Streaming into partitioned tables
When the data is streamed, data between 7 days in the past and 3 days in the future is placed in the streaming buffer, and then it is extracted to the corresponding partitions. Data outside of this window (but inside the 1 year, 6 month range) is placed in streaming buffer, and then it is extracted to the UNPARTITIONED partition. When there's enough unpartitioned data, it is loaded to the corresponding partitions.
We overcomed your situation by delaying the delete requests, or do once in 24 hours. You could script now the query for delete to use the streamingBuffer.oldestEntryTime as a param, and attempt to delete anything older than that.
https://cloud.google.com/bigquery/streaming-data-into-bigquery

Populating fact table with different sequence time

I am using the following query to populate my fact table:
Select sh.isbn_l,sh.id_c,sh.id_s, sh.data,sh.quantity, b.price
from Book as b
inner join Sales as sh
on l.isbn=sh.isbn_l
The main thing is that I want to load the table from a specific time to a specific time. So if I load today, I will get all the records from today till the last time I loaded.
And if I load it the day after tomorrow, I will get the datas from today after load time, till the day after tomorrow.
What I mean is NO DUBLICATED ROWS or DATAS. What should I do ?
Any idea pleasee ?
Thank you in advance
Streams (and maybe Tasks) are your friend here.
A Snowflake Stream records the delta of change data capture (CDC) information for a table (such as a staging table), including inserts and other DML changes. A stream allows querying and consuming a set of changes to a table, at the row level, between two transactional points of time.
In a continuous data pipeline, table streams record when staging tables and any downstream tables are populated with data from business applications using continuous data loading and are ready for further processing using SQL statements.
Snowflake Tasks may optionally use table streams to provide a convenient way to continuously process new or changed data. A task can transform new or changed rows that a stream surfaces. Each time a task is scheduled to run, it can verify whether a stream contains change data for a table (using SYSTEM$STREAM_HAS_DATA) and either consume the change data or skip the current run if no change data exists.
Users can define a simple tree-like structure of tasks that executes consecutive SQL statements to process data and move it to various destination tables.
https://docs.snowflake.com/en/user-guide/data-pipelines-intro.html

BigQuery streamed data is not in table

I've got an ETL process which streams data from a mongo cluster to BigQuery. This runs via cron on a weekly basis, and manually when needed. I have a separate dataset for each of our customers, with the table structures being identical across them.
I just ran the process, only to find that while all of my data chunks returned a "success" response ({"kind": "bigquery#tableDataInsertAllResponse"}) from the insertAll api, the table is empty for one specific dataset.
I had seen this happen a few times before, but was never able to re-create. I've now run it twice more with the same results. I know my code is working, because the other datasets are properly populated.
There's no 'streaming buffer' in the table details, and running a count(*) query returns 0 response. I've even tried removing cached results from the query, to force freshness - but nothing helps.
Edit - After 10 minutes from my data stream (I keep timestamped logs) - partial data now appears in the table; however, after another 40 minutes, it doesn't look like any new data is flowing in.
Is anyone else experiencing hiccups in streaming service?
Might be worth mentioning that part of my process is to copy the existing table to a backup table, remove the original table, and recreate it with the latest schema. Could this be affecting the inserts on some specific edge cases?
Probably this is what is happening to you: BigQuery table truncation before streaming not working
If you delete or create a table, you must wait a least 2 minutes to start streaming data on it.
Since you mentioned that all other tables are working correctly and only the table that has the deletion process is not saving data then probably this explains what you are observing.
To fix this issue you can either wait a bit longer before streaming data after the delete and create operations or maybe changing the strategy to upload the data (maybe saving it into some CSV file and then using job insert methods to upload the data into the table).
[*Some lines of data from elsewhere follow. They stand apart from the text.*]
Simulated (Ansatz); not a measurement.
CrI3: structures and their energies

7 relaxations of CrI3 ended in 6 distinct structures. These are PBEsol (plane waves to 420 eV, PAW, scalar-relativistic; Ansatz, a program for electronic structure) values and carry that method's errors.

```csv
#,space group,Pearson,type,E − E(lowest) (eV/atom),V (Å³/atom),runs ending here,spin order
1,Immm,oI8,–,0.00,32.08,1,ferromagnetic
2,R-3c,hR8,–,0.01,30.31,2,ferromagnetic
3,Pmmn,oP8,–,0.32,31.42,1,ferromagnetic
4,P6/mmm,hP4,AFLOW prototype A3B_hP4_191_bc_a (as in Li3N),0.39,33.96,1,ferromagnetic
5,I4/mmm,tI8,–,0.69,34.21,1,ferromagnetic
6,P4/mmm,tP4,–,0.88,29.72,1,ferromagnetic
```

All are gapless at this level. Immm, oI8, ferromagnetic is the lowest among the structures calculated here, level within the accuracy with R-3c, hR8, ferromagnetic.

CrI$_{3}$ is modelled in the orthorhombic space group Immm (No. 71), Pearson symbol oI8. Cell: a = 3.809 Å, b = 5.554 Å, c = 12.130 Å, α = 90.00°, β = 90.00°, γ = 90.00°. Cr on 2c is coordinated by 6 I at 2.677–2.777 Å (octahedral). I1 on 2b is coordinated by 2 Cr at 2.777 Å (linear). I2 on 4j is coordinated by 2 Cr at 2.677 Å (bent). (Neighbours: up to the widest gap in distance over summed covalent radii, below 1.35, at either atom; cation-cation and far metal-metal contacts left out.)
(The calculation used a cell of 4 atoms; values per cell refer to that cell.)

BigQuery range decorator duplicate issue

We are facing issues with BigQuery range decorators on streaming table. The range decorator queries give duplicate data.
My case:
My BQ table is getting data regularly from customer events through streaming inserts. Another job is periodically fetching time bound data from the table using range decorator and sending it to dataflow jobs. like
First time fetching all the data from table using
SELECT * FROM [project_id:alpha.user_action#1450287482158]
when i ran this query got 91 records..
after 15 mins another query based on last interval
SELECT * FROM [alpha.user_action#1450287482159-1450291802380]
this also gave the same result with 91 records.
however i tried to run the same query again to cross check
SELECT * FROM [project_id:alpha.user_action#1450287482158]
Gives empty data.
any help on this?
First off, have you tried using streaming dataflow? That might be a better fit (though your logic is not expressible as a query). Streaming dataflow also supports Tee-ing your writes, so you can keep both raw data and aggregate results.
On to your question:
Unfortunately this is a collision of two concepts that were built concurrently and somewhat independently, thus resulting in ill-defined interactions.
Time range table decorators were designed/built in a world where only load jobs existed. As such, blocks of data are atomically committed to a table at a single point in time. Time range decorators work quite well with this, as there are clear boundaries of inclusion/exclusion, and the relationship is stable.
Streaming Ingestion + realtime query is somewhat counter to the "load job" world. BigQuery is buffering your data for some period of time, making it available for analysis, and then periodically flushing the buffers onto the table using the traditional storage means. While the data is buffered, we have "infinite" time granularity. However, once we flush the buffer onto the table, that infinite granularity is compressed into a single time, which is currently the flush time.
Thus, using time range decorators on streaming tables can unfortunately result in some unexpected behaviors, as the same data may appear in two non-overlapping time windows (once while it is buffered, and once when it is flushed).
Our recommendation if you're trying to achieve windowed queries over recent data is to do the following:
Include a system timestamp in your data.
For the table decorator timestamps, include some buffer around the actual window to account for clock skew between your clock and Google's, and late arrivals from retry. This buffer should be both before and after your target window.
Modify your query to apply your actual time window.
It should be noted that depending on your actual usage purpose, this may not address your problems. If you can give more details, there might be a way to achieve what you need.
Sorry for the inconvenience.

Bigquery: How long should we wait to stream data after schema update?

I add three columns into my existing tables (change table schema). I can see them on the web UI.
But when I stream the data in , I have errors: no such field. I printed out the data content json, found it actually matched the schema.
How long should I wait for the changed schema to be seen for streaming? Any rule of thumb?
The cache invalidation frequency is currently set to 8 hours for streaming schemas. So if you change your schema, it may take up to 8 hours to be able to stream data to that table.
This is set so high in order to deal with very high rate of inserts without overwhelming our metadata servers.
We've got an internal bug to lower the cache time to a few minutes or less.